During the Federal Reserve Bank of Kansas City’s annual Math X Economics program, which is coordinated by the Economic Research department, students from Ruskin and Center High Schools got an inside look at the field of economics and the Fed.

Bank President Esther George gave opening remarks and explained the mission areas of the Fed and how economists at the Bank support our monetary policy function.

“Whether you’re going to be an economist, go into finance or explore other options, think about this particular aspect as a possibility someday,” George said. “I want you to think that there could be an opportunity for you at the Federal Reserve Bank of Kansas City.”

The morning was filled with insight into economics and how the Bank values knowledge of math and economics. Students heard about the field of economics from employees at the Bank and played games to develop skills related to probability and statistics. A panel of Bank employees shared their career paths with students and took time to answer questions to help the students better understand what jobs in economics look like.

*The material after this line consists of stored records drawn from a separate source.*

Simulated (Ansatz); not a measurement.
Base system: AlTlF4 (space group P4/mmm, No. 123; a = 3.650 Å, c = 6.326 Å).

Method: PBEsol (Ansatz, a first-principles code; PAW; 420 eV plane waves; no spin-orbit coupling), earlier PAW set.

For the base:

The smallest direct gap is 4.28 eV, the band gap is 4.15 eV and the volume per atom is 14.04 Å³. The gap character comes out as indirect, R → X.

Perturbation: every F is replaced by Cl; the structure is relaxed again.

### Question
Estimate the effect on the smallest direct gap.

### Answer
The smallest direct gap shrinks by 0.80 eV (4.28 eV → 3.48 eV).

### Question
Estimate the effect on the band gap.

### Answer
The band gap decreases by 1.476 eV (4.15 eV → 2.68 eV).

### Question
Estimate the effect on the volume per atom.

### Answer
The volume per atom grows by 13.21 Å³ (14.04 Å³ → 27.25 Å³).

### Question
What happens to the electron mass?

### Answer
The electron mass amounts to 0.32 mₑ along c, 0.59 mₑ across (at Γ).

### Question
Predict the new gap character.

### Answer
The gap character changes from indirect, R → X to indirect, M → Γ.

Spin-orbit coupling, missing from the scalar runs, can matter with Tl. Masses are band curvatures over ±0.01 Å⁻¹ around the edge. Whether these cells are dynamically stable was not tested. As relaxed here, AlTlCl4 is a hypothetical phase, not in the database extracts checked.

“They are a bunch of smart kids with good questions,” said Thealexa Becker, a data scientist in the CADRE department. “I got the impression they were thinking more about their careers than just what to choose for a major.”

The students, a mix of sophomores, juniors and seniors, are high achievers who are mostly college bound. Terri Redden of Ruskin High School, who teaches business classes and has been at the school for 25 years, enjoyed watching students participate in probability games and learn about technology applications that apply to data science.

“As a business teacher, I’m all about the numbers,” Redden said. “With this generation, everything is on their phone, but they don’t always connect technology to the business world. They need to be connected to this environment.”

Jayden Phi, a junior at Center High School, was a top scorer in the Math X Economics game activity. He thought the whole experience was great, but particularly appreciated the insight he gleaned from his fellow competitors.

“You learn a lot about people, who are more business-savvy,” he said.

Sarai Hunter, a senior at Center High School, will start at the University of Missouri-Kansas City in the fall. She plans to major in accounting and actuarial science because she really likes math. During the career panel she asked Bank representatives about their degrees and how their careers evolved. She walked away with a better perspective on careers with a math focus.

“I feel like I have more options available to me now than I thought,” she said. “I can use math for a variety of them.”

Vice President and Senior Research and Policy Adviser Jon Willis provided closing remarks, sharing his career path and his favorite parts of his work.

“All of you have two main resources—time and money—and economics is about how you decide to use them,” he said. “Part of my work is to look at how individual decisions add up to impact the whole economy.”